Supreme Court to finally decide on E-Levy injunction

Three MPs file suit against E-Levy approval

MPs want Supreme Court to restrain E-Levy implementation

Some Ghanaians complain about being charged for transferring GH¢100 and less

The Supreme Court of Ghana will Wednesday, May 4, 2022, hear an application for interlocutory injunction against the implementation of the Electronic Transfers Levy (E-Levy).

Three Members of Parliament from the opposition side on March 30, 2022, filed a writ asking the apex Court to declare the passage of the Electronic Transfer Levy Act as unconstitutional and must therefore be set aside.

Minority Leader, Haruna Iddrisu, Mahama Ayariga and Samuel Okudzeto Ablakwa, who are the applicants in the suit on April 19, 2022, followed up with an application for an order of interlocutory injunction to restrain the enforcement of the Act, pending the determination of their suit.

The Supreme Court, following the filing, fixed May 4, 2022, to hear the injunction application.
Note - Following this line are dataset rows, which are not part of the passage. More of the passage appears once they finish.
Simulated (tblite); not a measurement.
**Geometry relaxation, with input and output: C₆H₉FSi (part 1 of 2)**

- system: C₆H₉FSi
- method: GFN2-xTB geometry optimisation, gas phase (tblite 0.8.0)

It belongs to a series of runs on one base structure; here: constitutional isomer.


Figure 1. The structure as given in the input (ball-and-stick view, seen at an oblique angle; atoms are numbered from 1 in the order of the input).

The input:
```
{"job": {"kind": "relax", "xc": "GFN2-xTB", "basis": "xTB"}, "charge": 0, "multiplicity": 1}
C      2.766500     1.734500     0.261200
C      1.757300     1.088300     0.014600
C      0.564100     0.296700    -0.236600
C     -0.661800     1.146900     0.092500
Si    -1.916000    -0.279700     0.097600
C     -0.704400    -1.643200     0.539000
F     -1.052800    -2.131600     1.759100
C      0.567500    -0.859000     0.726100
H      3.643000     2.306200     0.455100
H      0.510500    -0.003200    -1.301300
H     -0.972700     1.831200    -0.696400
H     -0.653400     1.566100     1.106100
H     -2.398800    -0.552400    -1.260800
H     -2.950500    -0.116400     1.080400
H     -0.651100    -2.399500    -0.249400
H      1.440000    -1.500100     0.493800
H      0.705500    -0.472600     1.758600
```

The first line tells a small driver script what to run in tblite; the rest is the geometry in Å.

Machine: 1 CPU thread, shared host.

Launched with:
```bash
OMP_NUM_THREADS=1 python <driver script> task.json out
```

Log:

In their substantive suit, the applicants are asking the apex court to declare that on the authority of the SC case of Justice Abdulai v. Attorney-General, dated March 9, 2022, the constitutional quorum for decision-making and voting in Parliament within the meaning and intent of Article 104(1) of the 1992 Constitution is 138 MPs present in the Chamber of Parliament out of the 275 Members of Parliament; and not 136 MPs in the Chamber of Parliament.

The plaintiffs are asking for a declaration that in accordance with Article 104(1) of the 1992 Constitution of Ghana and on the authority of the Supreme Court case of Justice Abdulai v. Attorney-General, when the Speaker of Parliament put the question for the second reading of the Electronic Transfer Levy Bill, 2021, Parliament lacked the required quorum to vote on the motion before the House.

They want the court to hold that the purported vote on the motion for the second reading of the Electronic Levy Transfer Levy Bill, 2021 by the 136 Members of Parliament was in contravention of Article 104(1) and therefore null, void and of no effect whatsoever.

They are further asking for a declaration that in accordance with Article 104(1) of the 1992 Constitution of Ghana and on the authority of the recent SC case, when the Speaker of Parliament put the question for the Consideration of the Electronic Transfer Levy Bill, 2021 to the house, Parliament lacked the required quorum to vote on each clause of the Electronic Transfer Bill, 2021 before the House.

The three MPs have also appealed the Supreme Court to declare that on account of relief (d), the purported vote by the 136 MPs on each clause of the Electronic Transfer Bill, 2021, was in contravention of Article 104(1), and therefore null, void and of no effect whatsoever.

Attorney General’s response

Named as a respondent in the suit, the Attorney General and Minister for Justice, Godfred Yeboah Dame, has opposed the application for an interlocutory injunction against the E-Levy.

In an affidavit responding to the application, the Attorney General describes the request by the three MPs as incompetent.

Filed on April 29, 2022, the A-G said the application contained factual uncertainties adding that the plaintiffs failed to make a case that merits an injunction to be granted by the Supreme Court.

On the argument of factual inaccuracies in the case of the applicants, the A-G said such is displayed in the allegation by the applicants that “there were only 136 or the purported 137 Members from the Majority Caucus … present in the Chamber of Parliament” when the E-Levy Act was passed.

Godfred Dame further submits that the applicants have clearly failed “to demonstrate any facts, or the commission of any act or an omission on the part of Parliament in the constitutionally prescribed procedure for the passage of the Electronic Transfer Levy Act, 2022 (Act 1075) which vests them with a cause of action” in the Supreme Court.

Meanwhile the 1.5% charge on electronic transfers as provided by the Electronic Transfer Levy Act has since been implemented by the Ghana Revenue Authority.

As outlined by government, the E-Levy charge became effective on Sunday, May 1, 2022.